Fed up with the hassles and high price of the Frankfurt Book Fair—and contending that much of the business conducted there can be done just as well in other settings—Holtzbrinck USA is sending a bare-bones representation to the event this year.

"With other fairs being available, as well as the fact that we travel extensively to Europe without Frankfurt, and with the advent of e-mail and use of the Web, it got to the point where, given the cost and inconvenience of travel to the fair, it made sense for us to reduce our representation," John Sargent, president of Holtzbrinck USA told PW . Among the more onerous aspects of attending, said Sargent, are hotels' requirement that rooms be booked for an entire week, and the extended Friday evening hours on the exhibit floor. Fair executives have been working to ease the financial burden of attending the fair and were successful in wringing some concessions from the Frankfurt grounds management and from hotels.
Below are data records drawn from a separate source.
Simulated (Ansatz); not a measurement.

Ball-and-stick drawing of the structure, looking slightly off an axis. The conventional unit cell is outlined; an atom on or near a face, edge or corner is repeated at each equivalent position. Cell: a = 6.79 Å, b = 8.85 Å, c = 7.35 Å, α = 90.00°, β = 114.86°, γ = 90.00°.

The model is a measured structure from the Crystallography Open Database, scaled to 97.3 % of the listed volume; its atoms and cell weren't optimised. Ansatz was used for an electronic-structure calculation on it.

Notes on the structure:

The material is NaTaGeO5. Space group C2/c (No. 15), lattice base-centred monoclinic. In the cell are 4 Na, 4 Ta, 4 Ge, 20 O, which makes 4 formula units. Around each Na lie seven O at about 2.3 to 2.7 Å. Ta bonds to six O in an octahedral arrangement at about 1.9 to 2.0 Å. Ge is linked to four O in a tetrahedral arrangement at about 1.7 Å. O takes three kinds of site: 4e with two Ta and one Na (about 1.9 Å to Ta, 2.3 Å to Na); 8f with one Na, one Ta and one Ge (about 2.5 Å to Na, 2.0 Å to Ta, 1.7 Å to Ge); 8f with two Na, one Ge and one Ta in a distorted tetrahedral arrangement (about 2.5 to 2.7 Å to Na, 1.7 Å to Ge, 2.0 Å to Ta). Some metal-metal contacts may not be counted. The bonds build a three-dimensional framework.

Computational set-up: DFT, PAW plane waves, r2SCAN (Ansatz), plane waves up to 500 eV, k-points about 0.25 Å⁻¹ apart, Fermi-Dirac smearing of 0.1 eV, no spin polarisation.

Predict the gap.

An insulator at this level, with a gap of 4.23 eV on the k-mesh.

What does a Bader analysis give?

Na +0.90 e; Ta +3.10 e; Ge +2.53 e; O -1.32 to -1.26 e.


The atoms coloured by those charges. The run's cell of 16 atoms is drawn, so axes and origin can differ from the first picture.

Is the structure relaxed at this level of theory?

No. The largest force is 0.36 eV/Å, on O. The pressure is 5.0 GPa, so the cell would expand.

But now, hotels that originally agreed to changes in price and minimum-stay requirements for the 2003 event have reneged on that promise, said fair spokesperson Holger Ehling. "We have a written statement about which hotels will stick with the agreement [in 2004]," he said. "Whether they will stick to this promise is not up to us to say."

Sargent characterized the change in Holtzbrinck's attendance this year as a "very significant reduction," but did not reveal specific figures. He said the companies within Holtzbrinck USA each go independently and that the number and type of employees attending will vary among publishers — though Sargent has the final say.

"I had discussions with each of the publishers to get their point of view and I made the decisions with their point of view in mind," said Sargent. Those decisions have employees—including some at very senior levels as well as those in rights—scurrying to cancel or reschedule appointments made when they expected to be at the fair. Farrar, Straus & Giroux will have a booth, but other divisions will make do with a presence in Macmillan's booth. The decision does not affect Holtzbrinck companies outside the U.S.

Holtzbrinck's dissatisfaction does not appear to be shared by other publishers. U.S. attendance is expected to match that of 2002 and the amount of exhibit space rented is up 3%. Ehling said, "We feel very confident" that American publishers will support the fair.